Cluster Upgrades
sloth-kubernetes provides comprehensive cluster upgrade capabilities with multiple strategies, rollback support, and detailed planning.
Overview
The upgrade system supports:
- Multiple strategies: Rolling, blue-green, canary, in-place
- Pre-flight checks: Cluster health, etcd backup, node readiness
- Automatic rollback: On failure detection
- Node filtering: Upgrade specific nodes only
- Dry-run mode: Preview changes without applying
Commands
All upgrade commands require the stack name as the first argument. The kubeconfig is automatically retrieved from the Pulumi stack.
upgrade plan
Create an upgrade plan without executing it.
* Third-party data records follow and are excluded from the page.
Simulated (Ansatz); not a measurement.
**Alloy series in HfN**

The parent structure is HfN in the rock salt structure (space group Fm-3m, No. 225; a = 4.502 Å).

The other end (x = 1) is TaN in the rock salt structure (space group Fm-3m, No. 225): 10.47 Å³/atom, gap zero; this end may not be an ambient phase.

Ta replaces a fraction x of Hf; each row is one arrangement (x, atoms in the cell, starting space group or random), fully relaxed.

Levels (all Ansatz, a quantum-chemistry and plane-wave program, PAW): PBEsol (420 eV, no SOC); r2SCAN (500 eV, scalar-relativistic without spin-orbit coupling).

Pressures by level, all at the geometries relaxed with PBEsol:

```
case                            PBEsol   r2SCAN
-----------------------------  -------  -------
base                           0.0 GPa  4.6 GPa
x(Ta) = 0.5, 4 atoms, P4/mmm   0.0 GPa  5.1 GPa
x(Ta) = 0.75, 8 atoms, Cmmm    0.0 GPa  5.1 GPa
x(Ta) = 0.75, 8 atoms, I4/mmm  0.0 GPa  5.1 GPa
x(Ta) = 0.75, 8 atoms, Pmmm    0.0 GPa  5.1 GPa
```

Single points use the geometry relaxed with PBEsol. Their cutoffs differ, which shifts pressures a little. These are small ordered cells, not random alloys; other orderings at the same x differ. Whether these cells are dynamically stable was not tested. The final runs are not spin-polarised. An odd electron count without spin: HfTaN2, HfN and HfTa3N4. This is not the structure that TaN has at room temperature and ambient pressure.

sloth-kubernetes upgrade plan my-cluster --to v1.29.0
The plan shows:
- Current cluster state
- Nodes to be upgraded and their order
- Pre-flight checks to be performed
- Estimated downtime per node
- Potential risks identified
Flags:
| Flag | Description | Default |
|---|---|---|
--to | Target Kubernetes version (required) | - |
--strategy | Upgrade strategy | rolling |
upgrade apply
Execute the upgrade plan on the cluster.
# Execute upgrade with rolling strategy
sloth-kubernetes upgrade apply my-cluster --to v1.29.0 --strategy rolling
# Dry-run to see what would happen
sloth-kubernetes upgrade apply my-cluster --to v1.29.0 --dry-run
# Upgrade specific nodes only
sloth-kubernetes upgrade apply my-cluster --to v1.29.0 --nodes master-1,worker-1
# Force upgrade without confirmation
sloth-kubernetes upgrade apply my-cluster --to v1.29.0 --force
Flags:
| Flag | Description | Default |
|---|---|---|
--to | Target Kubernetes version (required) | - |
--strategy | Upgrade strategy | rolling |
--dry-run | Simulate without making changes | false |
--verbose, -v | Show verbose output | false |
--force | Skip confirmation prompts | false |
--nodes | Specific nodes to upgrade (comma-separated) | - |
--backup-dir | Directory for etcd backups | /var/lib/sloth-kubernetes/backups |
--timeout | Timeout in seconds per node | 600 |
upgrade rollback
Rollback to the previous Kubernetes version.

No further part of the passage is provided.